After two major outages in as many weeks — including the CrowdStrike crash — alarm bells are ringing about the world's overreliance on Microsoft. Andrew Chan...
Yes. But what if the world was 1/3rd Linux, 1/3rd windows, 1/3rd OSX? Then potentially the overall failure would have been less, which I think the point of this piece was.
It has a little bit to do with the OS. Windows does not have the same sandboxing capability for modules that Linux provides. The fact that the sensor needs to run in ring 0 is a problem, and eBPF at least mitigates much of the issue in Linux. But I think you meant that CrowdStrike is by no means blameless, and I agree - they have a long history of shitty implementations, and rightly deserve to be the focus of our anger.
I know it has nothing to do with macos. I agree it’s the QA piece. I heard upper managements theme was “two feet on the gas”. Also the CEO was the CTO of McAfee when they had a similar issue back in 2010 if I’m not mistaken. 🙃
Hopefully there are a bunch of programmers there right now standing in a circle around the desk of some manager and bombarding them with a continuous chant of “We told you so!” We knew in the 1990s not to trust stuff coming in off the Internet to be what it claims or reach its destination unmangled, and as I understand it, the software was blindly attempting to parse unverified threat definition files it had downloaded. Doing it all in ring 0 was just that extra crowning touch. This should have been caught before it even got to QA.
The problem with that logic is that this failure was not caused by Microsoft, it was caused by ClownStrike. Their software works on Windows and Linux (not sure about Mac) and they fucked up the linux software a few weeks before the Microsoft incident.
Even if Linux had more market share in the affected endpoints they would still have been affected, just on different timelines I guess.

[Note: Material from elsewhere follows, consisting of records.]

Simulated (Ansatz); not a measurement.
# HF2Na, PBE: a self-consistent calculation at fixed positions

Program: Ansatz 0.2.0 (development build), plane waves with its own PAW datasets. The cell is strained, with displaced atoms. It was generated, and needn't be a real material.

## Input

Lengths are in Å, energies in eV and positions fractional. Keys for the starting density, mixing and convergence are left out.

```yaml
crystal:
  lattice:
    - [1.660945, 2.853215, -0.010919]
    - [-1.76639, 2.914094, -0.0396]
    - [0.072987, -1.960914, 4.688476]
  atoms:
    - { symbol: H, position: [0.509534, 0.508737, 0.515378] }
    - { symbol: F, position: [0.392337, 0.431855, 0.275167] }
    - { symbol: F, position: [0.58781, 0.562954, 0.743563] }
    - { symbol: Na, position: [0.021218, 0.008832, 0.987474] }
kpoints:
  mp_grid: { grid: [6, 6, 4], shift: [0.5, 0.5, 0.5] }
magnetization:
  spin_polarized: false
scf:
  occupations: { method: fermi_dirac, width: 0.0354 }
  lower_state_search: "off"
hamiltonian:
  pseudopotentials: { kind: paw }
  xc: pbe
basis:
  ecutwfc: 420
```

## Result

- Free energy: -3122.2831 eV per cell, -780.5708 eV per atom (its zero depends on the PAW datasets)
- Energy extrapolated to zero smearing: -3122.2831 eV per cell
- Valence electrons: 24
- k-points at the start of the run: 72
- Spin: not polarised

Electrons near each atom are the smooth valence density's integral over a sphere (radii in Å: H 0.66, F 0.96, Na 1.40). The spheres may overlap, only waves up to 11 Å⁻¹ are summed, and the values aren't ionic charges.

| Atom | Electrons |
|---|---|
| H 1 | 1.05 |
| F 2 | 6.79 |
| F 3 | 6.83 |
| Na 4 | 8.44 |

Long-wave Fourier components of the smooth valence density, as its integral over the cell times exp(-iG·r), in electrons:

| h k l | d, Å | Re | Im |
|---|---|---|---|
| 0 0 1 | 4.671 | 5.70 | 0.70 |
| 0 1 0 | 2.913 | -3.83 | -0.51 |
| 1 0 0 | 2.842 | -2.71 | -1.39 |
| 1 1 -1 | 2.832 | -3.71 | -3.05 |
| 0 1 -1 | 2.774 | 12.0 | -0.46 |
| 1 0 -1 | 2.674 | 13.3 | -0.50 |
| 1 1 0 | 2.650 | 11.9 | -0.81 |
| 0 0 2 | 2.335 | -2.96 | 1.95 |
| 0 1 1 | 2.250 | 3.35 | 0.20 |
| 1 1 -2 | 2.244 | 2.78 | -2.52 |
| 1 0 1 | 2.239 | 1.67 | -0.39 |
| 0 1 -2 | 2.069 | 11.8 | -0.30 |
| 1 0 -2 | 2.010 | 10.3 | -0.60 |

I’m not claiming it was Microsoft’s fault. I blame crowd strike. But freebsd is not windows. A bad patch could have had a different result on a different system. They’re different.
The only difference might be some linux distros hold two kernels, so you have a backup boot. And some have immutable system like A/B android so if boot fails it auto rollsback to the old working state
Yes. But what if the world was 1/3rd Linux, 1/3rd windows, 1/3rd OSX?
The 1/3 running macOS (they haven’t called in OS X in many years now) wouldn’t have to worry, because Apple provides kernel event access for security tools running in user space. The CrowdStrike Falcon Sensor driver on macOS runs as a System Extension, and runs 100% in user space (“Ring 3” in Intel parlance) only — so if it misbehaves, the kernel can just shut it down and continue on its merry way.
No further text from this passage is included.